Long-distance travel requires high-power chargers at regular intervals. Larger BESS installations, generally in the range of 0.5–2 MWh, can supply short-duration high-power charging by buffering energy from the grid. This approach supports the development of EV charging corridors and reduces dependence on large transmission or substation upgrades, which typically involve longer lead times.

3. Fleet depots

Fleet depots serving electric buses, logistics vehicles, and last-mile delivery fleets operate on defined schedules with predictable charging demand. BESS can be used to shift charging to off-peak hours, limit peak demand from the grid, and improve reliability where grid capacity is constrained. This model is relevant for large fleet electrification programmes that require coordinated charging without overloading local distribution networks.

4. Aggregated or virtual power plant (VPP) model

Multiple BESS-enabled charging stations can be digitally aggregated and operated as a single resource. Such aggregation enables participation in grid-support functions, including peak load management and demand response, subject to regulatory approval. In India, the commercial viability of this model depends on evolving rules for energy storage participation in power markets and ancillary service mechanisms.

To scale BESS-backed EV charging effectively, India needs coordinated policy and commercial signals:

1. Financial incentives / capex support for initial pilots — small grants, viability gap funding or low-cost loans for combined solar + BESS + charging pilots. These de-risks early projects.

2. Clear grid-interconnection / tariff treatment for BESS at charging sites — allow BESS to be registered for ancillary markets and avoid punitive distribution charges that undermine economics. The Ministry of Power EVCI guidelines (2024) already clarify charging operations; complementary BESS rules will help.

3. Demand charge reform or time-of-use (ToU) signals — ToU tariffs that reward off-peak charging improve the BESS business case.

4. Standardised procurement & performance contracts — templates similar to SECI’s (Solar Energy Corporation of India Limited) BESPA (Battery Energy Storage Purchase Agreement) will accelerate private investment and bankability. SECI’s large BESS tenders provide a procurement model to learn from.

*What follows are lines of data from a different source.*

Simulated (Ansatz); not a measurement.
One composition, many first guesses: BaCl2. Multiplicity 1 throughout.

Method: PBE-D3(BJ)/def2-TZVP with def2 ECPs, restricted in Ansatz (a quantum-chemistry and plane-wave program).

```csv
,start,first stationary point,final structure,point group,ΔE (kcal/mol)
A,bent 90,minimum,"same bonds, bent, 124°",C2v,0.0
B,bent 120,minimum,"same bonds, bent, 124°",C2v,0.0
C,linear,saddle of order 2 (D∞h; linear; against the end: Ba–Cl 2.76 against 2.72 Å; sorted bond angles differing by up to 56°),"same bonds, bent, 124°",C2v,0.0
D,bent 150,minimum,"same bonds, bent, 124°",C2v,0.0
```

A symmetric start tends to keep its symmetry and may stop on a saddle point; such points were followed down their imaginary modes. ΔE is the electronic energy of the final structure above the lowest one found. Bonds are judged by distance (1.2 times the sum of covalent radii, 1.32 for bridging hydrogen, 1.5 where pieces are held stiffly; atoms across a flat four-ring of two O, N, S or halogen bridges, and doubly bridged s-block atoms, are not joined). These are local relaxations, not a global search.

5. Highway concession frameworks allowing private operators — allow concessionaires to monetize rest-area charging and BESS services (e.g., through availability payments or revenue-sharing).

  • Right-sizing: match BESS energy (kWh) to expected charge throughput (sessions/day) and power (kW) to peak simultaneous charging.
  • Thermal management, fire mitigation and standards: adopt international safety practices and ensure local installers are certified.
  • Controls / EMS: an energy management system that orchestrates grid, BESS, solar and chargers is critical for reliability and revenue stacking.

Battery Energy Storage Systems (BESS) can support the expansion of India’s EV charging infrastructure by improving power availability, managing peak demand, and enabling greater use of renewable energy. Global deployments indicate that pairing fast chargers with storage can reduce grid constraints and improve reliability. With SECI-led BESS tenders, national EV and charging guidelines, and supportive tariff and market frameworks, India has an opportunity to pilot and scale BESS-backed charging hubs that are efficient, scalable, and aligned with long-term electrification goals.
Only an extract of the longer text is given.